You've been doing good work lately, and the boss is thinking of acknowledging your contribution. How would you like to be thanked? With a bonus, or with some kind of award?
If you want the money rather than the glory you'd be in good company. That's how most bosses want their own good work rewarded (and arrange their compensation package accordingly).
And it's how almost every economist would advise your boss to reward you. But don't be so sure it is what you really want, what would yield you the most lasting satisfaction.
One of the big issues in business - particularly big business - is how best to motivate and reward good performance.
Since economics is defined by some economists as the study of incentives, you'd think this was right up their alley. But economics is so focused on monetary incentives that most economists tend to assume away any non-monetary motivations.

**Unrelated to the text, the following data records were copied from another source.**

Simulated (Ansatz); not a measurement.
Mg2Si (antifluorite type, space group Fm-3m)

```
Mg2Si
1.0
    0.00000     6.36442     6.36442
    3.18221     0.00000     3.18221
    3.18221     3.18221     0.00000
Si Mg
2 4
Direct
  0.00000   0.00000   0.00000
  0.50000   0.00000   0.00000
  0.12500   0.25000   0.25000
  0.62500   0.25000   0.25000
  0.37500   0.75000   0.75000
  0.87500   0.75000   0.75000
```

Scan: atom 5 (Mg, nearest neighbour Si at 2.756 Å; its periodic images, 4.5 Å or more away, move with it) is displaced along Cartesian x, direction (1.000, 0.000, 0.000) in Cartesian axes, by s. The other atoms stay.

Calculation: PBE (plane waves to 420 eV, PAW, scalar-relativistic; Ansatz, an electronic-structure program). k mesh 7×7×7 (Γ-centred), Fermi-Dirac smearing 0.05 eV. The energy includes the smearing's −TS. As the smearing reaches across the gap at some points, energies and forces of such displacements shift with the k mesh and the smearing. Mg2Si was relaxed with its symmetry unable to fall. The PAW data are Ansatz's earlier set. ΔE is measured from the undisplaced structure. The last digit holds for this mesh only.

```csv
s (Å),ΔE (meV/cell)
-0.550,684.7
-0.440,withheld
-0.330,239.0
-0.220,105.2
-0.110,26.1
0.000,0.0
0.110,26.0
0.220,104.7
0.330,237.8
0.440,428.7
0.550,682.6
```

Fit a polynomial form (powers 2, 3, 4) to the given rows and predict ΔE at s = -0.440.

They'll tell you the best way to "incentivate" people is performance pay: promise them a particular bonus provided they meet the targets you've set on a few "key performance indicators". Apart from that, just pay the good performers more than the poor performers.
But there's a lot more to human motivation than that and, fortunately, some economists are starting to take a less narrow approach to the topic. One is Professor Bruno Frey, of the University of Zurich.
In a paper with Jana Gallus he discusses The Power of Awards and puts them into the context of other forms of reward. Money is obviously the most common form and it has the great advantage of "fungibility" - you can spend it however you choose. And it can be applied marginally - do a bit more, get a bit more; do a lot more, get a lot more.
A second form of reward is non-monetary, but still a material award: fringe benefits, such as a company car or a particularly attractive office. These have the disadvantage of lacking fungibility (I might prefer money to a car), but usually carry a tax advantage. Even a corner office brings me status that isn't taxed.
Money and cars are "extrinsic motivators" - you do a good job as a means to getting what you really want. The message is slow to get through to business, but among behavioural economists there's now more interest encouraging "intrinsic" motivation - you do a good job because it makes you feel good. You're good at what you do and you enjoy doing it. You like knowing you've done a lot to help your customers.
The way to foster intrinsic motivation is to treat your staff well, of course, but the key is to give people discretion in the way they do their jobs. It's the opposite of trying to tie them up with KPIs.
Frey and Gallus say awards fall somewhere between these two approaches - they're extrinsic, but often not material. They include titles, prizes, orders, medals and other decorations. They are ubiquitous in society, if not business.
They're widely used in public life (various ranks of the Order of Australia), the entertainment industry (Oscars, Grammys, Logies), journalism (Walkleys, journalist of the year), sport (Brownlow medal, Dally M medal, Olympic medals), academia (fellowships of prestigious scholarly bodies, honorary doctorates, Nobel prizes) and the Catholic Church (canonisation and papal knighthoods).
The point is that the many advantages of awards suggest they should be used more in the business world.
For one thing, they're cheap to confer, but highly valued by the recipient because of the recognition as well as status they bring - provided you don't give out too many, make them too easy to attain or award them to the clearly undeserving.
More significantly, they avoid the drawback of KPIs and performance pay. The authors say such inducements are appropriate only if the performance criteria are precisely determined and measured. But for many complex activities, this is not possible.
If it isn't, KPIs encourage what social scientists euphemistically call "strategic behaviour" - gaming the system by performing well only on those dimensions that are measured.
Monetary rewards may reduce work effort by crowding out intrinsic motivation, training people to try hard only when there's money to be gained. Why spend time helping a colleague when this might help them achieve their KPIs at the expense of your own?
The authors say monetary rewards don't induce employee loyalty. They're a strictly commercial transaction. But awards do encourage loyalty, as well as intrinsic motivation.
Overpaid chief executives shouldn't assume their workers are as materialistic as they are, nor should they imagine their firm would do better if their workers' materialistic tendencies were heightened.